ACF doesnot decay though it has passed ADF stationarity test

I am working on a time series with around 2500 data points. I have used the ADF test to check for the stationarity of the series, the series passed the test and results are shown below

But when I perform ACF and PACF test, there is slow decay of ACF (shown below) which means my time series is non-stationary. So do I have to difference the time series at this point to make it stationary?

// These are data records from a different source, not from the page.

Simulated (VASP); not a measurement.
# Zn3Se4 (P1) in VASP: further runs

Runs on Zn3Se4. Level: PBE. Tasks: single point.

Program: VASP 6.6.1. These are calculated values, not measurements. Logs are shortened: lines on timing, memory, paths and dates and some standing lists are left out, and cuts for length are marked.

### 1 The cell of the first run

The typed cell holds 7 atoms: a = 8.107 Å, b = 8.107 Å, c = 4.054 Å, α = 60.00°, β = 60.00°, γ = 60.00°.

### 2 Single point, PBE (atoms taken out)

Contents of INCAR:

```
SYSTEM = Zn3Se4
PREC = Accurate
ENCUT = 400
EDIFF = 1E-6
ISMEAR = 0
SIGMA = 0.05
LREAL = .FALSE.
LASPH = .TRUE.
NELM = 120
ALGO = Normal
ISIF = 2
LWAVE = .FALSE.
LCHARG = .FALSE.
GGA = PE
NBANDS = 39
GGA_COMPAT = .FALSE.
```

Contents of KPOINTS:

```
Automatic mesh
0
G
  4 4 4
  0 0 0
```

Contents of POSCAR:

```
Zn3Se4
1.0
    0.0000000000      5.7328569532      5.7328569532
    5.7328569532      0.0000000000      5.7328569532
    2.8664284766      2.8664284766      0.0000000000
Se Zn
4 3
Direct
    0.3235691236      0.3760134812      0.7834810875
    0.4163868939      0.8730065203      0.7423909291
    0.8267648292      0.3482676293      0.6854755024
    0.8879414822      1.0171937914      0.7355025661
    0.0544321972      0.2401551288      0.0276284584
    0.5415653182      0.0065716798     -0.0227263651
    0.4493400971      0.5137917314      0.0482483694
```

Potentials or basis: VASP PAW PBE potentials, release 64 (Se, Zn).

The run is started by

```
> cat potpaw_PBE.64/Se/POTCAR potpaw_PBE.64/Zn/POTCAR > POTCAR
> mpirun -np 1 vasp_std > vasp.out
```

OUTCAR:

• In what sense did your data "pass the test"? The output in the first image appears to show very strong evidence of non-stationarity. – whuber Jun 13 '19 at 16:59

Well, I am not 100% sure of what I am about to say, but I don't see why a slow decay in ACF implies non-stationarity, for example:

Let $$x_t:= 0.999*x_{t-1} + \epsilon_t$$ where $$\epsilon_t$$ follows a $$N(0,1)$$ distribution for every $$t$$ and $$\{\epsilon_t\}$$ presents no autocorrelations

$$\{x_t\}$$ is therefore a stationary series that will present high positive autocorrelations for a lot of lag values. It will eventually converge to $$0$$, but $$\rho_{1000} = 0.9999^{1000}$$ is still $$0.9$$

• So what 'q' value could be used for the ARMA(4,q) model considering the delayed convergence? – raginibm Jun 13 '19 at 19:05
• Well, it's complicated. Sometimes it's more of an art than a science. My approach would be to stay with the simplest valid model. One of the ways to check if a model is valid is taking the residual series and checking for its ACF/PACF. Ideally, they should show no autocorrelation – David Jun 13 '19 at 21:42
• When people say a "slow decay" in ACF implies non-stationarity, they mean "slower than exponential". It would be hard to tell the difference using the ACF estimated at the first 25 lags if the lag-1 autocorrelation were as high as 0.9999; but here it's only about 0.9, & should have decayed much quicker than this if the serieswere stationary. – Scortchi - Reinstate Monica Jun 14 '19 at 9:17
• @Scortchi That is true for a lag-1 process like an ARIMA(1,0,1), but there is no guarantee of that being the case. Real-life data often follows much complicated patterns – David Jun 14 '19 at 9:30
• All stationary ARMA($p,q$) models exhibit exponential decay (sometimes with sinusoidal oscillations) in either the ACF or PACF for lags after $\max(p,q)$. Anyway, if you've a stationary ARMA model you think would fit the patterns in the ACF & PACF of this series, why not describe it in your answer? – Scortchi - Reinstate Monica Jun 14 '19 at 13:04

See The difference between the three Augmented Dickey–Fuller test (none,drift, trend). Note that you're effectively performing a test of the hypothesis the de-trended series has a unit root ("Exogenous: Constant, Linear Trend"). A de-trended series with no unit root is quite consistent with the empirical auto-correlation functions you show if the deterministic linear trend is strong.